This Holocaust Monument In Belarus Is Haunting — And Subversive
KHATYN, Belarus (JTA) — Even by Soviet standards, the massive memorial complex near Minsk to the victims of Nazi atrocities stands out for its immense scale and ambition.
Spread across half a million square feet — roughly the size of 10 football fields — the haunting Khatyn Memorial is essentially a graveyard not for people, but for entire villages wiped out by the Nazis in Belarus. Byelorussia, as it was then known, was one of the few places in Europe where German brutality toward non-Jews matched their anti-Semitic savagery.
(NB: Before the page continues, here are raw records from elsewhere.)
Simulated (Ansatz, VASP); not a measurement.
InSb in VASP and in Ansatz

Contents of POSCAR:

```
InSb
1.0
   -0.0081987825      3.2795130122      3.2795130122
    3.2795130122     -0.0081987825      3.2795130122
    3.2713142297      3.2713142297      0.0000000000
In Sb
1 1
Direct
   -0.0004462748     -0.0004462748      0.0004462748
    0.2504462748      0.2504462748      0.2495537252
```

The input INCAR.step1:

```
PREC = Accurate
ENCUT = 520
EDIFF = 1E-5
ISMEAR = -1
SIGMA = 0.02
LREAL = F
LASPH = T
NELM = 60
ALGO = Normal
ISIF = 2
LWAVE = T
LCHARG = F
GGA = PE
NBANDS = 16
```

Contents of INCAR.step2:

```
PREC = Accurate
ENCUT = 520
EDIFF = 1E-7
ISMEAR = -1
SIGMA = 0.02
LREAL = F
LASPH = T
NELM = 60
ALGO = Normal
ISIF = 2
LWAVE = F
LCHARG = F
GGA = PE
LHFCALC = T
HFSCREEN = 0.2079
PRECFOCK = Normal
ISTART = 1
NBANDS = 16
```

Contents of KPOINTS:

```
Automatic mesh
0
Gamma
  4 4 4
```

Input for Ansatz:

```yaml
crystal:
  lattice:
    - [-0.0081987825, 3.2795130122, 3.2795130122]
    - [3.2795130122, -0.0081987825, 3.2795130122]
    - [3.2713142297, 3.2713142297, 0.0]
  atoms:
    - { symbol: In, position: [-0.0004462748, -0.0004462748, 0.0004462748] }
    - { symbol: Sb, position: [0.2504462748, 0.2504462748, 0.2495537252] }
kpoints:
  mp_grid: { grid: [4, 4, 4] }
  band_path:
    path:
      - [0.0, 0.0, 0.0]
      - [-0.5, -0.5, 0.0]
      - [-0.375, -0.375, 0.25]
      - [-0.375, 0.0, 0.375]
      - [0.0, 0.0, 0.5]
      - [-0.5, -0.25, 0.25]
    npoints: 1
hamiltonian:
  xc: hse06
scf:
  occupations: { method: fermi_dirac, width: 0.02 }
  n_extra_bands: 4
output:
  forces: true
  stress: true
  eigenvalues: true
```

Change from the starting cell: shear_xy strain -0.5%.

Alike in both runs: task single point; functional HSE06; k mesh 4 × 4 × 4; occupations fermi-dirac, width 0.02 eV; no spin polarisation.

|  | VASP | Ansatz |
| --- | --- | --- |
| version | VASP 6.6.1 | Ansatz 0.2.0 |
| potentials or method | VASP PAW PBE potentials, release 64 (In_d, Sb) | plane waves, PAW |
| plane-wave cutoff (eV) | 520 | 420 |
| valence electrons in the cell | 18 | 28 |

The memorial features soil from each of the 186 villages razed by the Nazis in Belarus — 3 million civilians here were killed by Nazis, including 800,000 Jews — and a symbolic tombstone for each village. Bell towers toll here every hour for each of the houses that the German and Ukrainian troops burned in the former village of Khatyn in the massacre of March 22, 1943. And there’s a bleak, black marble monument called the Wall of Sorrow.
The monument “was revolutionary,” said Chaim Chesler, founder of the Limmud FSU Jewish learning group. “There is nothing quite like it anywhere in the former Soviet Union, not in terms of scale, design and concept.” Limmud FSU regularly brings visitors to the monument.
But the Khatyn monument is unusual not only for its size and the scale of the tragedy it commemorates.
The complex’s chief architect was Leonid Levin, an uncommon honor for a Jew at a time of virulent state anti-Semitism in the Soviet Union. It also features a rare Soviet depiction of individual, unglorified grief and suffering by ordinary people: a statue called “The Unbowed Man.”
Designed by sculptor Sergei Selikhanov, the work depicts Yuzif Kaminsky, the only villager who survived the Nazi massacre in Khatyn, cradling the corpse of his dead son, Adam. The Kaminsky family wasn’t Jewish, but the father’s grief stands for all the suffering inflicted on the region — and in stark contrast to typical Soviet-era statues of defiant soldiers or a glorious Mother Russia.
“The inclusion of such work was revolutionary when my father decided on it,” said Levin’s daughter, Galina Levina. “Architecturally and conceptually, he was decades ahead of his time.” Leonid Levin died in 2014.
The Soviet rulers selected Levin along with two other partners to head the project in 1967. State anti-Semitism reached new heights that year with Israel’s victory in the Six-Day War against Moscow’s Arab allies.
“I think it was a recognition of Leonid Levin’s excellence, and a realization that he was the best man for the job,” she said.
In 1970, Levin won the prestigious Lenin Award, the highest civil distinction of excellence conferred by the Soviet Union, for his work on Khatyn. He became one of only a handful of Jews who received it.
Chesler of the Limmud FSU group said he found this honor “the most astonishing element of the whole story” of the Khatyn monument. “Clearly, it shows Levin had a great deal of trust from Belarus’ communist rulers, and he used that trust to make something truly great,” Chesler said.
Simon Lewis, a historian and research fellow at the Freie Universität Berlin who has written about the Khatyn monument, told JTA that Levin was probably selected for the job because he was trusted by the government to deliver a monumental, patriotic message.
It didn’t hurt that Levin had nationalist credentials to offset his Jewish ethnicity, Lewis noted.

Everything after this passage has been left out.